Thursday, 7 November 2013
Pandan Cupcakes by Wang Xing Hui
Ingredients :
Corn oil 粟米油.......... 150 g
Icing sugar 糖粉.......... 120 g ( i use 90 g)
Eggs 鸡蛋.......... 4 nos (lightly beaten)
Self-raising flour自发粉 .......... 150 g
Dry grated coconut 干椰丝.......... 30 g (not used in this attempt)
Pandan paste (screw pine) 香兰浓缩香精 .......... 1 1/2 tsp (Note 1)
Methods :
1. Mix the dry grated coconut together with the sifted flour.
干椰丝和自发粉混合均匀备用。
2. Beat the corn oil and sugar using hand whisk until sugar dissolve.
油和糖粉用打蛋器打至糖溶化。
3. Add in 1/3 of the beaten egg into No. ( 2 ) and follow by the flour mixture.
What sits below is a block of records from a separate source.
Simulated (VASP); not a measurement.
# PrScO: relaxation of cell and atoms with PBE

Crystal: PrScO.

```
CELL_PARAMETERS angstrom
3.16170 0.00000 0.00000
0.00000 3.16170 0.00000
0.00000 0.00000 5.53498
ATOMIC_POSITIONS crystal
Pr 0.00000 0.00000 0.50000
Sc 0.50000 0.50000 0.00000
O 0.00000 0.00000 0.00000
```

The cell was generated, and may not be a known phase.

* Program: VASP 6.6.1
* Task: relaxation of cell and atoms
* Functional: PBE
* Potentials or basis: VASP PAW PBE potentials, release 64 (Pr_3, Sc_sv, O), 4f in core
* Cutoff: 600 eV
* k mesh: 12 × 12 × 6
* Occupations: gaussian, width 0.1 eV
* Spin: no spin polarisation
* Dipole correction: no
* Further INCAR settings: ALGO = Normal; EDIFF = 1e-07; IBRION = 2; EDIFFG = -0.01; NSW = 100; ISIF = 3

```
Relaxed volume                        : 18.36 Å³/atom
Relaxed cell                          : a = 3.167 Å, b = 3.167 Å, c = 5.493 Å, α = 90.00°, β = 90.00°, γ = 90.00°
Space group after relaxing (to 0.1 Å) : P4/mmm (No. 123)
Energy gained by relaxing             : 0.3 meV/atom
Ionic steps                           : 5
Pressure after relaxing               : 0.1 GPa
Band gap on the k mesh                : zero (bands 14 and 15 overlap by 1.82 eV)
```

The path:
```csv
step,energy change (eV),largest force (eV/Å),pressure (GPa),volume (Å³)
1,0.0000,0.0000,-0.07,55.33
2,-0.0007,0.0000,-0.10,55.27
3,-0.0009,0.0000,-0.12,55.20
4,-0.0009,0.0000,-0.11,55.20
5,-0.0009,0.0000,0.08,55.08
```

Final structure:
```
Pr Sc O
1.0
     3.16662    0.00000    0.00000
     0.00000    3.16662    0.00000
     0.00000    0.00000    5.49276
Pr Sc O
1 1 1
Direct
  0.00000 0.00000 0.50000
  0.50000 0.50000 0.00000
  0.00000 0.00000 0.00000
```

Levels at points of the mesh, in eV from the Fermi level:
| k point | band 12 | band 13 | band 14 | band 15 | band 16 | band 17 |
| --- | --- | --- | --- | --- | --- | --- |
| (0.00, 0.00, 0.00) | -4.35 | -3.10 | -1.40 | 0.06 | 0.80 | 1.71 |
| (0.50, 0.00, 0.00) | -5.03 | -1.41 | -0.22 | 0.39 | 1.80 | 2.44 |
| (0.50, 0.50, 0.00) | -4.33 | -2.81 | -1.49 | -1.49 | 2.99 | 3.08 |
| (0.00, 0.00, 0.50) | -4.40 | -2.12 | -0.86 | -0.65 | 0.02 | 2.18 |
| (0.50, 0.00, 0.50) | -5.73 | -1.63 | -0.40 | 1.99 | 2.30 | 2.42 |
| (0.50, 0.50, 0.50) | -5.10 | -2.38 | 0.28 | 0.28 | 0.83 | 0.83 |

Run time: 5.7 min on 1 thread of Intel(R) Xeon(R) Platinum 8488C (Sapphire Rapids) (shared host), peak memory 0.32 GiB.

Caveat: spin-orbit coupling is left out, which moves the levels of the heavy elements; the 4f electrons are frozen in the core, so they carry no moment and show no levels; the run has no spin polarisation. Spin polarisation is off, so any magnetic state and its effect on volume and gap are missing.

Continue until all the egg and flour is mixed with No. (2). Mix well.
蛋液和分类分次加入做法 ( 2 )中,搅拌均匀。
4. Lastly add in the pandan paste and combine well.
最后,加入香兰精搅拌均匀。
5. Scoop the batter into the paper mould.
用汤匙滔入纸杯内 8 - 9 分满。
6. Put into pre-heated oven at 150 C for 25 minutes or until cooked.
送人预热烤箱以 150 度烤 25 分钟或至熟即可。
Note:
1. Cut pandan leaves into small pieces and blend to get the juice.